Thursday, August 18, 2011

Countdown


There’s a countdown on my whiteboard marking eleven more days.  Is it a countdown of excitement, or one of dread?  Ask me now, ask me later, who knows y if I’ll answer the same way twice.  I’m sitting on a soft, queen-sized bed in a huge room painted the colors I chose.  To my right, all my beloved books are displayed on a ceiling high bookshelf with various accoutrements I’ve acquired over time.  My dorm room will be small, bare, cramped, filled with the essentials and shared with another.  I spent this afternoon floating in neck-deep sea water, eyes closed against the sun, warm waves lapping gently across my face.  I somersaulted in the ocean and brushed against the smooth sand.  I sang at the top of my lungs with a smile on my face, and danced in the waves in a bikini, unashamed in the knowledge that I was alone and unobserved.  My face is red and my body brown.  I showered in a private bathroom redone not six months ago.  I have my family around me, my brothers, my mother, my dad will be home soon.  Pretty much perfect.

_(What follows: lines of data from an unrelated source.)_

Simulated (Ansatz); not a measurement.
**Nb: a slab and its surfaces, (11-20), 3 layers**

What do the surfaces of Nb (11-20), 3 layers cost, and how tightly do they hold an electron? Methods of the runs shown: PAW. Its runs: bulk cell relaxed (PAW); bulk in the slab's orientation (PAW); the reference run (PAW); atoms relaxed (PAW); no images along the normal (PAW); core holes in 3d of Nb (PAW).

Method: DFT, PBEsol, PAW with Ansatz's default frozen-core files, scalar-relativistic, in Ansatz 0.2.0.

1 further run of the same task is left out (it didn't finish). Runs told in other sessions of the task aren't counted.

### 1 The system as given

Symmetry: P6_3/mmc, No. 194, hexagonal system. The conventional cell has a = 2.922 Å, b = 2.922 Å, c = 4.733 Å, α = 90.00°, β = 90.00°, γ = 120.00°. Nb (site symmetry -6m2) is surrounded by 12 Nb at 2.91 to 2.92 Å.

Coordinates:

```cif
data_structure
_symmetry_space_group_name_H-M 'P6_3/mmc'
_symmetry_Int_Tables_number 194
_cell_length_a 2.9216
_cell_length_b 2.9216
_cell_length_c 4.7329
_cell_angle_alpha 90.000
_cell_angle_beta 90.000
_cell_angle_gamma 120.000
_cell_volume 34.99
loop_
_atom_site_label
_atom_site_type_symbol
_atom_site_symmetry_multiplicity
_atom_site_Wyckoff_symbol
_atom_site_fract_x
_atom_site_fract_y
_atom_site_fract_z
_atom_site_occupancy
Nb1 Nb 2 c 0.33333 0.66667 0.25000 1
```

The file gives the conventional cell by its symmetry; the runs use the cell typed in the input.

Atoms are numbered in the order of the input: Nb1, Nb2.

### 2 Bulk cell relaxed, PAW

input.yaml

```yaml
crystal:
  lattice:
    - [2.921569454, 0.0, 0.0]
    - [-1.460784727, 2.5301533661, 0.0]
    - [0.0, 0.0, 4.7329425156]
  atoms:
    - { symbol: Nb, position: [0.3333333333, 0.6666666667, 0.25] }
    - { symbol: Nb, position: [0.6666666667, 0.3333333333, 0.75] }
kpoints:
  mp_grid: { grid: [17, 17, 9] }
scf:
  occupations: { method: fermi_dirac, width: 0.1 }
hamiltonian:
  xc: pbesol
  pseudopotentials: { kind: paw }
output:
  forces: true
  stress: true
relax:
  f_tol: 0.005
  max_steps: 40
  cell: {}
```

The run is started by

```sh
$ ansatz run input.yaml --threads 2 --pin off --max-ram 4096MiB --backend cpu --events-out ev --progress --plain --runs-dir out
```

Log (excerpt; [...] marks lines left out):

But however perfect it might seem, the truth is that it doesn’t feel right anymore.  After eighteen years, the natural instinct to leave the nest, that age-old urge to leave home and strike out on one’s own is now fully developed and finally attainable.  I have a life sprawling ahead of me, a path at my feet that will carry me away from my family toward a future of my own.  As much as I love Florida summer, I find myself almost wistful for Michigan winter, because it already feels like my life.  That’s me, the pale college student in fluffy pants, rather than the bronze high schooler in shorts.
I want to start my classes.  I want to wake up early, stay up late, work on homework.  I want to meet my professors and get to know my classmates.  I want to go out to eat and I want to skip meals.  I’m ready to move on to the next great adventure before me.
Of course, I’ve got a lot of room cleaning before that can happen.  That’s what this week is for!